This second view of the panel shows Cambridge station itself.
Let us start with some background items. The panel surface is steel, so that magnets can be used to attach things to it. The red rings at top left are button collars. Placed over a button, they prevent the signaller from pressing it. For example, suppose that a slow load is to be taken over a level crossing. The road driver will phone for permission; when he grants it, the signaller will place collars over the buttons for the signals guarding the crossing. When the road driver phones again to say that he is clear, the collars can be removed. As well as red collars, yellow and green ones are available (though I'm unaware of specific meanings for them).
Printed or handwritten labels can also be attached magnetically. For example, the yellow track circuit near the middle carries labels identifying the various trains sitting on that track.
The switches and lights near the top left are for controlling power to the interlocking within the signal box itself. Underneath it, at an angle, can be seen the symbol representing the signal box and panel itself, in approximate correspondence to its true position (if a signaller facing the panel turns 150 degrees or so to the right, he will be looking out of windows towards the station).
Now to turn our attention to the tracks. Cambridge station consists of four bay platforms, two at each end, and a number of through lines. From top to bottom, they are:
The signals at each end of the bottom double-ended siding actually apply to both of the non-circuited sidings: the points where they merge are hand-worked and indications light up along both arms. The two rotary switches underneath these are nothing to do with them, but are the points keys for the scissors crossover at the centre of the platform line.

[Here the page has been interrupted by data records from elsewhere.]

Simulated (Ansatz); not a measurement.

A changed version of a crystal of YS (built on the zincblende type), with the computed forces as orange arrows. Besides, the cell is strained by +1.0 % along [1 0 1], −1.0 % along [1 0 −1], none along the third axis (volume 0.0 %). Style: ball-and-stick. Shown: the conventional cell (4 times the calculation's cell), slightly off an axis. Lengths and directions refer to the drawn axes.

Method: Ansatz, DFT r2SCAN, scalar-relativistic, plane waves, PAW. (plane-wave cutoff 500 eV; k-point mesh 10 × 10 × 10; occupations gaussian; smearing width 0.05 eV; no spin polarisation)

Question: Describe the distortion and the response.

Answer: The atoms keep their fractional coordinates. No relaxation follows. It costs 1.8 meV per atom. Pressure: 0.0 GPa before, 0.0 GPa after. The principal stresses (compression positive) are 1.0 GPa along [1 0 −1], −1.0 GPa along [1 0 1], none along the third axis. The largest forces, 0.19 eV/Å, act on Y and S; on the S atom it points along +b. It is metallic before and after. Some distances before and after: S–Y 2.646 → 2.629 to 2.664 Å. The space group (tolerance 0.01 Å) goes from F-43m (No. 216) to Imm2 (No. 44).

Several of the signals, notably the ones at the ends of the platforms, carry subsidiary aspects. These are shown on the symbol, and they light up white when the subsidiary aspect clears (the white dots visible in the photo are probably reflections of the flash, not cleared signals).
Returning to the bays, it can just be seen that trains 2C56 and 1C65 are sitting in the southern bays and 1M54 in one of the northern ones. It may also be possible to see that there is an indicator, labelled "TRS", embedded in the line representing the platform edge, almost at the end. This is the "Train Ready to Start" indication; when platform staff press a button on the station itself, this light flashes to tell the signaller that the train is ready and a route should be set for it as soon as practical.
It is possible to see buttons at the inner end of each bay, not associated with a signal. These are "exit-only" buttons. On Cambridge panel separate buttons are provided for signalling trains into and out of the bays, which are track-circuited throughout while, on the other hand, the same button is used for both functions in the case of the various non-track-circuited sidings. In other words, the "exit" button is placed near the end of the track-circuiting while the "entry" button is placed near the signal, and one or two buttons are used accordingly. Practice on this varies around the country - on other panels it would be normal for a single button to be used for both functions in a bay platform.
The four signals around the scissors crossover in the middle have two buttons each, one with a red rim and one with a yellow one. When setting a route up to these signals, the red button is used (as the "exit" button for the route) to clear the signal in the normal manner, and the yellow button to clear the signal only when the approaching train has almost reached it. The second case (a "warner route") is used where the crossover is not yet in the correct position for the approaching train or where there is another train occupying the track immediately beyond the crossover. If the route is set in the normal manner, the line must be clear for 183m beyond the next signal (a distance known as the "overlap), which in this case means that the crossover points are locked as part of the route setting and the signal can't clear while the other train is there. Choosing the second option allows the overlap to be obstructed, with the delayed yellow warning the driver to take extra care.
The extra buttons on the two goods lines are "wrong direction exit" buttons. If a train is standing on the line and requires a new locomotive, it would have to be signalled on from the opposite end of the line to normal (e.g. in the case of the northbound line, it would be signalled in from the northern end). There is no button at the other end of the line to act as the "exit" button for this route, so this button is used for the purpose. Since there is no signal at the end of the line, it can only be used if the line is occupied.
Arrow symbols can be seen beside the platform and through lines. These lines are bidirectional, and the arrows light up to show which direction route has been set.
One odd feature of the diagram can be seen on the left hand side - the brown track circuit apparently carrying a connection between the two outer tracks across the central one. In fact, there are two separate crossovers leading from the central track, and all four possible combinations of setting are allowed.
The two train-describer berths to the side of the sidings are used for outgoing movements. Since trains signalled into these sidings are almost certain to stay for a while or be broken up and rearranged, the train description is deleted as the train enters the siding. Instead, when a train is ready to depart, a new description is entered by hand on a keyboard and placed (by pressing an appropriate button) into one of these berths. When a train departs in the appropriate direction from any of the sidings, it is assumed to have that description, which is then moved along the diagram in the normal manner.